Problems(and solutions) installing HPC 12.6 over Kali

WSL2 is is the most important win11 app that i use, for Sage, Pari, Singular and mixing with
Numba/Cupy/Jax and soon more dask_cudf.

Recently, I decided to update my nvhpc to the new one, Also, now, working over Kali WSL2.
I wanted to see how it goes with Nsight/System/Compute.

NVIDIA HPC SDK Current Release Downloads | NVIDIA Developer

The summary, it is not a big secret to say WSL2 has serious RAM management problems.
I have at least one crash/day.

1)Installing Problems
2)Problems with Numba
3) Problems with cupy.
ok. one by one

a- wget https://developer.download.nvidia.com/hpc-sdk/24.9/nvhpc_2024_249_Linux_x86_64_cuda_12.6.tar.gz
b- tar xpzf nvhpc_2024_249_Linux_x86_64_cuda_12.6.tar.gz
c- nvhpc_2024_249_Linux_x86_64_cuda_12.6/install

Then boom crashes. WSL2 have ram problems. It uses ram up to the upper limit and instead
of abort, it crashes. But it is annoying even with copy just copy some files. What is the Problem?

It turned out that the install copied already many files before it crashes.

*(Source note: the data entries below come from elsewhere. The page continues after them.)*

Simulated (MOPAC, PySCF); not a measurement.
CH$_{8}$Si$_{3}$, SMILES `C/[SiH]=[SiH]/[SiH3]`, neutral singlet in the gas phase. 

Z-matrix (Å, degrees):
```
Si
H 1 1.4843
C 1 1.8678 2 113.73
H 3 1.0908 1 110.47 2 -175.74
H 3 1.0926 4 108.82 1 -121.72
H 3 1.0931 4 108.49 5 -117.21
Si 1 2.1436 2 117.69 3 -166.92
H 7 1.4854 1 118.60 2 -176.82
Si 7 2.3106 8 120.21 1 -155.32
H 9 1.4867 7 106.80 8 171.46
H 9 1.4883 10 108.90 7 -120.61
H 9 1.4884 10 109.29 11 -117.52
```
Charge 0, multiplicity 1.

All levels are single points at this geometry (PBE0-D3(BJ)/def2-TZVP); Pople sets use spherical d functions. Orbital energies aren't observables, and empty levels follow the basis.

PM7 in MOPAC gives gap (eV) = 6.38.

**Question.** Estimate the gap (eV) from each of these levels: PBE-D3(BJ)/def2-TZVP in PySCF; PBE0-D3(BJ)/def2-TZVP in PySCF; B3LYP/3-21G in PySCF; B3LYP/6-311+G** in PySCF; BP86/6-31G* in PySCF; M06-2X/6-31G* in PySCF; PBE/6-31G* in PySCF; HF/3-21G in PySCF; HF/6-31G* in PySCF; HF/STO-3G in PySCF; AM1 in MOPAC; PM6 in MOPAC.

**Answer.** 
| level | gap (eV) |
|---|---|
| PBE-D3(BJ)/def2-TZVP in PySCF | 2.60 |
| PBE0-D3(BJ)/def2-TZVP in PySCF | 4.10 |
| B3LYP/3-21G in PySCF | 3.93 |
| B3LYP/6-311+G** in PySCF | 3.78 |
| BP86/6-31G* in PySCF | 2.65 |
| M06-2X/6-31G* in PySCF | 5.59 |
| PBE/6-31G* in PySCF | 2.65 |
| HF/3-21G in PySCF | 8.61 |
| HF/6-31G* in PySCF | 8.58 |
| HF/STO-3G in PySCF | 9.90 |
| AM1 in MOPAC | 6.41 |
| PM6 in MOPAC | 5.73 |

I use ncdu to compare what already copied.
The first time i restart but the same crash.
So, I will not download 12G for nothing. I used to ncdu to compare what copied and what remained
Then here the simple trick

DELETE some files from the untared dir (that you created in b using tar xpzf …)
for example delete
drwxr-xr-x 6 mabd mabd 4096 Oct 10 18:46 comm_libs
drwxr-xr-x 15 mabd mabd 4096 Sep 24 02:44 compilers
drwxr-xr-x 3 mabd mabd 4096 Oct 10 18:46 cuda
if they are already copied and then launch the install again for the remaining
drwxr-xr-x 11 mabd mabd 4096 Oct 10 20:35 examples
drwx------ 3 root root 4096 Oct 10 18:46 math_libs
drwxr-xr-x 4 mabd mabd 4096 Sep 24 02:38 profilers
drwxr-xr-x 6 mabd mabd 4096 Sep 24 02:43 REDIST

It will copy the rest and make for you the needed symbolic links and then give you the nice


generating environment modules for NV HPC SDK 24.9 … done.
Installation complete.
HPC SDK successfully installed into /opt/nvidia/hpc_sdk

If you use the Environment Modules package, that is, the module load
command, the NVIDIA HPC SDK includes a script to set up the
appropriate module files.

% module load /opt/nvidia/hpc_sdk/modulefiles/nvhpc/24.9
% module load nvhpc/24.9

Alternatively, the shell environment may be initialized to use the HPC SDK.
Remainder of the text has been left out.